Thank you very much for your support!
[Home] [Databases] [World Law] [Multidatabase Search] [Help] [Feedback] | ||
England and Wales High Court (Family Division) Decisions |
||
You are here: BAILII >> Databases >> England and Wales High Court (Family Division) Decisions >> S v S [2008] EWHC 519 (Fam) (19 March 2008) URL: http://www.bailii.org/ew/cases/EWHC/Fam/2008/519.html Cite as: [2008] EWHC 519 (Fam), [2008] 2 FLR 113 |
[New search] [Printable RTF version] [Help]
This judgment is being handed down in private on 19/03/08 It consists of 12 pages and has been signed and dated by the judge. The judge hereby gives leave for it to be reported.

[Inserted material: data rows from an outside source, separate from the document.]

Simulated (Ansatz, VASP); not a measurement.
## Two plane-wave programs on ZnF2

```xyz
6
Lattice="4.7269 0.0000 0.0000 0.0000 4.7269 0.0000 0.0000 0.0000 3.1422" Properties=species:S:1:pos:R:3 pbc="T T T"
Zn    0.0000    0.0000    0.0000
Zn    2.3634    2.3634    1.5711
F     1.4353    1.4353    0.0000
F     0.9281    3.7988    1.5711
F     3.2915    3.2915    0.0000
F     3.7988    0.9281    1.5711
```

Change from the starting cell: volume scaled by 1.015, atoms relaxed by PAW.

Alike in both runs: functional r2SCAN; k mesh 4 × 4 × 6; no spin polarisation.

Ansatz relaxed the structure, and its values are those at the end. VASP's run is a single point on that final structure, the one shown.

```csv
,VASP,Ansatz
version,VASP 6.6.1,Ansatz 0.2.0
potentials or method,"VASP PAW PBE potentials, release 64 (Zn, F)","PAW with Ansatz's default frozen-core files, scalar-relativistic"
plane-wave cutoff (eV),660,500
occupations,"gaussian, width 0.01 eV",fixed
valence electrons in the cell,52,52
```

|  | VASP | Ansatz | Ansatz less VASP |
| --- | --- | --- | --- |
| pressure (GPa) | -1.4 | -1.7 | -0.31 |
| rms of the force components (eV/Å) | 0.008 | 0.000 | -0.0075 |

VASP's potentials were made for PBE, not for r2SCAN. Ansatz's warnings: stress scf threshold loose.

The judgment is being distributed on the strict understanding that in any report no person other than the advocates or the solicitors instructing them (and other persons identified by name in the judgment itself) may be identified by name or location and that in particular the anonymity of the children and the adult members of their family must be strictly preserved.
FAMILY DIVISION
Strand, London, WC2A 2LL |
||
B e f o r e :
THE PRESIDENT OF THE FAMILY DIVISION
____________________
S |
Applicant |
|
- and - |
||
S |
Respondent |
____________________
Jane Rayson (instructed by Symons & Gay) for the Respondent
Hearing dates: 11/10/2007
____________________
Crown Copyright ©
Sir Mark Potter, P :
Y/E 5 April 05: £178,200 (net: £113,912) 5 April 06: £93,300 net: £59, 781) 5 April 07: £242,300 (net: £145, 380)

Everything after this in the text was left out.